I was particularly curious about the question submitted (not by me) about the Open Meeting Law:
Question: Why does your office not prosecute violations of the Open Meeting Law? Or, if you don't have the resources to devote to such prosecutions, how about providing some advice and assistance to the citizens who are willing to take up the cause of transparency in government?
DA Conley: We do handle open meeting law complaints and, through it, we do our best to foster transparency and accountability. The open meeting law is very broadly written - and intentionally so - but its fundamental purpose is to ensure that citizens have access to the decisions made by their representatives. There are few state laws so important to the practice of democracy, and I was very glad to learn that so many Universal Hub readers voted for this question.
As District Attorney and as a former member of the Boston City Council, I can tell you from first-hand experience that very few violations of the open meeting law are intentional. Most people in government try to act in the spirit of the law, but because the law is broadly written, it can sometimes lead to disagreements over the interpretation and applicability of the law even among reasonable, well-intentioned people (including lawyers). There is also sometimes misunderstanding over what the remedies the law provides. It can impose fines on institutions found in violation, but rarely against individuals; it can order a correction of any past transgressions, usually by making public any meeting minutes or information previously withheld; and it can order an end to any practices not in keeping with the law. As DA, I've found the best course is usually to explain to officials, in writing, the rules by which they must abide and bring them into voluntary compliance.
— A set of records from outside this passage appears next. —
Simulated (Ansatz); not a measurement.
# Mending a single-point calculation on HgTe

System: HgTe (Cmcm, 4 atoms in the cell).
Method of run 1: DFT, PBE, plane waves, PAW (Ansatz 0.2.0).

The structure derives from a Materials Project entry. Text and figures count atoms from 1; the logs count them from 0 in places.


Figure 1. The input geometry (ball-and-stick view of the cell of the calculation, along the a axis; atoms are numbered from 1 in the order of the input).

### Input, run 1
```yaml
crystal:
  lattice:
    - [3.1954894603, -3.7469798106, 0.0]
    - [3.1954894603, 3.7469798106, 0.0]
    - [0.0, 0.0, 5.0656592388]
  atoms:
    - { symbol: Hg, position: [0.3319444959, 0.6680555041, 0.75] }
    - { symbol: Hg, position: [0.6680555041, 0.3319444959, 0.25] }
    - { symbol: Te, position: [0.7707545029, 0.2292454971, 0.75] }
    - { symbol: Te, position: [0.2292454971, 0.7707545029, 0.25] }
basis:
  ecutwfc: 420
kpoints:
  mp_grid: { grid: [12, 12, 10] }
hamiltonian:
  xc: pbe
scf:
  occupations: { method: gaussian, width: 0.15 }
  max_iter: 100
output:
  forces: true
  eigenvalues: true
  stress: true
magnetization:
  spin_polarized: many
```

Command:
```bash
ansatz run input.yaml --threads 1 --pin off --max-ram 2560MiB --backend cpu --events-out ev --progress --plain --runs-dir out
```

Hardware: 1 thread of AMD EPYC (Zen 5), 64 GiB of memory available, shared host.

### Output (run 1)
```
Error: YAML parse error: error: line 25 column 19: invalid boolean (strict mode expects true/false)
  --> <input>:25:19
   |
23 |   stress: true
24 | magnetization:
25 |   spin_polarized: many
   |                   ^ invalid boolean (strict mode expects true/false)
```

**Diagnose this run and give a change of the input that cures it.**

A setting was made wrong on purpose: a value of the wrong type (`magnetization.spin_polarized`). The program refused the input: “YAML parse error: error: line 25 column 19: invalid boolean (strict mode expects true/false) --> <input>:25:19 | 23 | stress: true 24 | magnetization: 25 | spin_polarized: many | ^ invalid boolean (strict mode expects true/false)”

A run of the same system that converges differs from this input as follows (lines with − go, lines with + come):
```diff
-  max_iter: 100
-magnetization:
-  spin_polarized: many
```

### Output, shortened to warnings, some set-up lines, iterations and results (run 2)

My advice to citizens who really take this issue to heart - and, in fact, to every citizen - is to participate in the life of your community. It's a rewarding experience and one that, I think, will reinforce my contention that most of those in public office really do care about what the average resident thinks and therefore genuinely wants as open and transparent a process as possible.
Beyond that, should you encounter what you feel is a violation of the law, first bring it to the attention of the offending agency. Document your experience in a letter, then follow up with a phone call. If the agency or its representative is not responsive, then don't hesitate to bring it to my office - we can and will take action.